Incremental Backup Script

Last updated 2008/03/18

Return to the Suffield Academy Network Documentation Homepage

A printable version of this document is also available.

Introduction

Suffield Academy provides networked disk space for all of its users, and encourages its use as part of a regular backup strategy. We back up the entire disk array nightly to another hard disk as part of our disaster recovery plan.

Unfortunately, we do not have enough space to archive each of these full nightly backups. So, while we are protected against the server crashing, we do not have the ability to recover files from a particular point in time.

To remedy this problem, we designed a custom backup script to satisfy the following criteria:

Snapshot backups are supported by most backup packages. However, integrating user directory exclusion and reporting lead us to customize our own backup script.

Our script uses the rsync utility to perform the actual backups, though other utilities (such as cpio) could be substituted with relative ease. The script is written in Perl, and uses a few external modules for user reporting (LDAP and SMTP).

Note that this script is intended for backups to hard disk (not tape). Because it stores full snapshots of the backed up files, yet excludes common files, the backups must all reside on a single disk so that links (inodes) may be shared between files.

Design Issues

(This section deals with the design considerations for the script. If you just want to start using the script, skip down to the usage section.)

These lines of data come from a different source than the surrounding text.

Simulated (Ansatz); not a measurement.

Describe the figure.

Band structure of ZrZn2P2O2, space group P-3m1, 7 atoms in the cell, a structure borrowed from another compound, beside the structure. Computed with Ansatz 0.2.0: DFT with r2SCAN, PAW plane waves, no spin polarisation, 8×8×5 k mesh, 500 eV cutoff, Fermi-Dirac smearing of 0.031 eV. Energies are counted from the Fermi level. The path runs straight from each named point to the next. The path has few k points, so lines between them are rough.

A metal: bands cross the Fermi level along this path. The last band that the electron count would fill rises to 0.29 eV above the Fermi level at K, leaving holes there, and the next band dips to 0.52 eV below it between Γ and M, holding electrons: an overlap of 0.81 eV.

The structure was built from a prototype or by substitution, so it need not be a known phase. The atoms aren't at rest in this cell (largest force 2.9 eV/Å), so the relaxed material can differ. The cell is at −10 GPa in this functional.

While searching for methods to create snapshot backups, we found an excellent strategy for backing up only incremental changes. It involves using hard links on the filesystem to store redundant (e.g., unchanged) files, and rsync to transfer only files that change between backup sessions. Please read the paper for more information; a discussion of the technique is beyond the scope of this document.

We investigated existing solutions that use this strategy (including a program called rsnapshot, which looked very promising. Based on the features and existing code base, we decided to adopt this strategy for our backups.

We would have liked to use an existing solution for backing up, but encountered a few significant issues that could not be resolved without writing custom code:

Because of these issues, we needed to write our own code to perform the backups. The project started as glue code to tie together existing solutions, but it quickly became clear that a fully custom solution would be needed to address all of the issues.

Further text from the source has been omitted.